His bountifulness Lord Mandelscience.

Three-voices Labour continues on its incoherent round of static ring-fenced saving cuts spending maintenance.

The announcement by Lord Mandelson today that the science budget would be ‘sacrosanct’ conflicts in a diametric sort of manner with the Treasury’ insistence that 2011 would have to see ‘efficiency savings’ in that very same budget. “I have drawn a line in the sand” said Mandy. Until the tide comes in this evening, that is.

There have long been three views about Britain’s economy under Gordon Brown, because there are three people trying to run it. These comprise two different ideas about how the engine works (Darling and Brown) and no idea at all about anything except jam tomorrow and circuses today (Mandelson).

The Business Secretary demonstrated this yesterday when he said banks should loosen lending conditions for new science companies. He also said they must cut the price of loans, rather than use the “fig leaf” argument that companies were not seeking to borrow. Your interpretation options for this remark are ‘liar’ and ‘idiot’. The answer’s probably both.

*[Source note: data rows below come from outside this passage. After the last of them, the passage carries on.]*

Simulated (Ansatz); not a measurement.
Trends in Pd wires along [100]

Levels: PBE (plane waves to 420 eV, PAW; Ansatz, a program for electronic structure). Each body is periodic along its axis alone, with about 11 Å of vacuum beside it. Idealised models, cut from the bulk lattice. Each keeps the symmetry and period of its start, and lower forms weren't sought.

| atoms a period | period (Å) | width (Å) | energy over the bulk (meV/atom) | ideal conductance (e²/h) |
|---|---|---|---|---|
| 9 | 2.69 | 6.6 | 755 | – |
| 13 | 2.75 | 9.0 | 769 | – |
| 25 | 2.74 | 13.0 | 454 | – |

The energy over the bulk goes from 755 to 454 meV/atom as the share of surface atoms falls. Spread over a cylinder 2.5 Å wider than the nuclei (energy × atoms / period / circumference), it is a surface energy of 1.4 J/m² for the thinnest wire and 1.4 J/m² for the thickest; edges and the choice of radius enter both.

However, Mandy is ever the opportunist: he takes his chances, and nothing is left to chance. The reason the Business Minister has decided to ringfence science spending is that, this very week, the Royal Society published The Scientific Century, a document arguing ‘the need to place science and innovation at the heart of the UK’s long-term strategy for economic growth’. Dare I say that arriving at such a conclusion is hardly rocket science?

The Treasury is rather more concerned with the enormous black hole in this, the tenth year of the Century.

I’m told the hint from the Treasury corner is ‘efficiency’. While Peter Mandelson has been busy covering up the 76% write-off of the regional innovation scheme over the last few months, chaps working for Alistair Darling have been trying – at long last – to get some value for money for the taxpayer. Listen, ten seconds to midnight is better than never.

My usual Mole in this Whitehall region suggests that Darling and his chums will find it pretty damned hard trying to lasso the ether that is science and its contribution to our wellbeing.

For one thing, there is no science involved at all in the measurement of what contribution science actually makes to our income as a nation – let alone its culture. Lord Rees (the Royal Society’s boss) says we will be ‘left behind’ without the appliance of science, but then we always have been. The problem as always with Britain is lots of ideas and lousy marketing. Plus – when times get tough (eg, now) we sell the Rights, the chocolate factory, the port of Dover,our electricity industry, and anything else we can offload to pay for spending madness.

Even how much we spend on scientific research is a nightmare number to find. And there is also the question as to whether governments should be doing it at all. Given the track record in that area, my answer would be ‘usually, no’. But this is merely the same answer I’d give to anything innovative involving government: you could show a Time Machine to public servants, and they’d use it to go back into the past to reconfigure their contribution to the present. (For politicians, insert ‘legacy’ for contribution).

Anyway, according to the BBSRC it gets about £450 million a year. Now I know that sounds like a lot, but let’s put it into perspective.

It’s almost exactly half what we spent invading Iraq in a three-month period.

It’s just under 5% of what we spend on prescriptions. If we means-tested prescriptions (at even the most generous level) we could treble science spending and not feel a thing.

It’s under 3% of what Patricia Hewitt spent on a Connecting for Health project that neither connected anyone nor contributed anything to the national wellbeing – although it did bankrupt three IT suppliers.

I think you take my point: Mandy’s line in the sand is more a drop in the ocean. Or pissing on a Tsunami.